On the whole, I tend to avoid big cities. I prefer smaller places that I can wander around without getting tired out, or feeling overwhelmed by their sheer size. Thus in recent years I've stayed away from London, the biggest UK city of them all, even though it's just an hour away by train. Similarly for Birmingham and Manchester. In fact I've never even been to Manchester.
Some other cities, not so vast, have more appeal. They generally have some historic or cultural draw, such as an ancient heart, still well-preserved, or a famous museum, or a cathedral. This is obviously true of York and Lincoln, Oxford and Cambridge, Shrewsbury and Worcester, and many other places.

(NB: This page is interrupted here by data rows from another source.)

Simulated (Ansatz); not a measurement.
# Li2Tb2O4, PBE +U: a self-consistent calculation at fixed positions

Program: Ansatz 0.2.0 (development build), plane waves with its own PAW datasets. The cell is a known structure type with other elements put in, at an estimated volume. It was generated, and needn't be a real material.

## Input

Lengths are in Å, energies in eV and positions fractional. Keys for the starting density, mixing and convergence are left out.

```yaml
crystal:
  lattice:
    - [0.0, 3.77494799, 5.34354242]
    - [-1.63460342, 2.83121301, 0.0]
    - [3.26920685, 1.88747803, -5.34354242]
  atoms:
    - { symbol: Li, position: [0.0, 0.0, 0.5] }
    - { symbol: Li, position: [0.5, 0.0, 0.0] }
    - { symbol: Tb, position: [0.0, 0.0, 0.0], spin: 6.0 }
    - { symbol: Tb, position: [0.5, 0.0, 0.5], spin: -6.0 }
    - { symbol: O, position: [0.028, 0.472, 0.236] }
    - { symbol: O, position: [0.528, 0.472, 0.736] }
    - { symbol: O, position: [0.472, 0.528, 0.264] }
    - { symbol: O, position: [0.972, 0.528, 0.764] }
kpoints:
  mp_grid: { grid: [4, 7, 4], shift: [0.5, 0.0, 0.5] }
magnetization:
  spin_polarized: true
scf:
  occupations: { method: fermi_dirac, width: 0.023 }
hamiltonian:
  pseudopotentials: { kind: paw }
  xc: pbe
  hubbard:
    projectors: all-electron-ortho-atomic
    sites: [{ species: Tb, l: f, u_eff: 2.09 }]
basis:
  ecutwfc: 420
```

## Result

If a city is by the sea or close to it, or on a great river, that in itself tends to make me want to go and see it. I am not often disappointed. So, for instance, I liked Liverpool very much, went there in 2014, and would go again. And I wouldn't rule out having further days out in Bristol, Cardiff and Swansea. I wasn't so impressed by what I saw of Hull, as I drove along its waterfront on the way to Spurn Head, but I probably will go back and take a proper look at it. For much the same reason I wasn't terribly impressed by Middlesbrough, but would still give it some more time.
One big city however has always called to me, though never yet visited, except to shoot past on the A1: Newcastle.
But this year I finally went to see it. I was staying thirty-odd miles to the north, and discovered that Alnmouth station had a good train service. The off-peak return fare to Newcastle from Alnmouth was only £7.20. As much as I love driving, it seemed sensible at that price to go by train and avoid all hassles with parking in the city centre. It would also give me a great excuse to trip around on the Tyneside Metro. I could use that to reach Whitley Bay, Cullercoats and Tynemouth, three of Tyneside's beach resorts. I am relentlessly curious to visit places that look interesting on the map. I am very, very good at interpreting maps - always have been - but there is no substitute for walking around in person. My day on Tyneside was going to involve a lot of footwork! But, given the right shoes, the exercise would do me good. And I'd come away with it all recorded by Tigerlily's camera.
I took a lot of pictures on 15th June, the day of my trip. Over four hundred. It meant several very late nights in the caravan, to process them all.
I first made sure that I had a cooked breakfast. This was it:
Thus fortified, and with some fruit in my bag to resort to during the hours ahead, I drove to Alnmouth station. It had a curiously south-of-England feel. It's clearly used by a lot of commuters. In fact, were it not for the overhead electric cables (it's a third-rail system in my part of the world) I might be standing in a Sussex station. I'd taken these shots the evening before, when checking out the parking facilities. They show the station and, incidentally, capture that extremely rare beast, the evening train to Chathill, one of only two stopping trains that station gets each day. You're stuffed - or in Sir Vince Cable's words, shafted - if you miss either.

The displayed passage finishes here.